• U.S.

Suspect in Kansas City Shooting Thought to Be White Supremacist

3 minute read

Updated 4:40 a.m. E.T. on Monday

Three people were killed when a gunman targeted users of a Jewish community center and residents of neighboring retirement community in the Kansas City suburb of Overland Park on Sunday.

Shots were reportedly fired at a parking lot behind the Jewish Community Center of Greater Kansas City about 1 p.m., Overland Park’s police chief John Douglass told media.

A retired doctor and his 14-year-old grandson were shot dead before the assailant fled the scene and opened fire minutes later at nearby Village Shalom, a residential community, killing a woman.

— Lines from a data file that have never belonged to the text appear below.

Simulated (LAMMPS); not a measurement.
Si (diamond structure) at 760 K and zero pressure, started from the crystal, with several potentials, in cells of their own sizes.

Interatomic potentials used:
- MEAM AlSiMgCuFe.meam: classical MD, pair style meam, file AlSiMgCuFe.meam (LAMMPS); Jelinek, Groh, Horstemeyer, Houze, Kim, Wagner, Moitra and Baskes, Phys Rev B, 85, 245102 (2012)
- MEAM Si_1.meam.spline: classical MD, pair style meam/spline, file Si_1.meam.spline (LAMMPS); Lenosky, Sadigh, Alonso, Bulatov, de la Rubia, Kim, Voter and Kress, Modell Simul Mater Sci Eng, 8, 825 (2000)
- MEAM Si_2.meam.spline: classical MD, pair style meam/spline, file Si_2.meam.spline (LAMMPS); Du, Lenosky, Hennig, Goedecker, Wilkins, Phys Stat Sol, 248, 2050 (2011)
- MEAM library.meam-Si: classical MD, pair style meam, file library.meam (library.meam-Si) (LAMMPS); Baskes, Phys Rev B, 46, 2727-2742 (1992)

The shooter was later detained near an elementary school and was booked under a believed alias, Frazier Glenn Cross, on charges of first-degree murder, according to the Associated Press. The gunman reportedly yelled “Heil Hitler” as he sat in police car after being arrested.

Officials have been cautious in identifying the shooting as a hate crime. “As you might imagine we are only three hours into this investigation,” said Douglass. “There’s a lot of innuendo and a lot of assertions going around. There is really very little hard-core information.”

However, the Southern Poverty Law Center (SPLC), a civil rights advocacy organization that follows hate groups, identified the suspected gunman as a 73-year-old white supremacist well-known in the state and the former “grand dragon” of the Carolina Knights of the Ku Klux Klan, a paramilitary organization.

Miller previously served three years in a federal correctional facility on weapons charges and for conspiring to assassinate the founder of the SPLC. He has a long history of intimidating minorities, stockpiling weapons and organizing extremist militia groups.

The suspect is also known to have financially supported and written more than 10,000 posts for the Vanguard News Network, an openly anti-Semitic outlet whose founder has openly called for the extermination of the Jews.

Miller’s attack outside the community center came as it hosted a rehearsal for a production of To Kill a Mockingbird and auditions for “KC Superstar,” a singing competition for high school aged students from around the city.

“We were all very scared. People were calling their loved ones and some of the children didn’t know what was going on, but the ones that did were definitely very scared,” Jenessa Watkins, who was inside the community center when the shooting occurred, told CNN.

“I’m just very grateful to God that no one inside the building was hurt. But my heart really goes out to the families of the victims.”

Speaking at an Easter prayer breakfast Monday, President Barack Obama said the killings had cast a pall over the Jewish holiday of Passover, which began Monday. “Nobody should have to worry about their security when gathering with their fellow believers. No one should ever have to fear for their safety when they go to pray,” he said.

“As Americans, we not only need to open our hearts to the families of the victims, we’ve got to stand united against this kind of terrible violence, which has no place in our society. And we have to keep coming together across faiths to combat the ignorance and intolerance, including anti-Semitism that can lead to hatred and to violence.”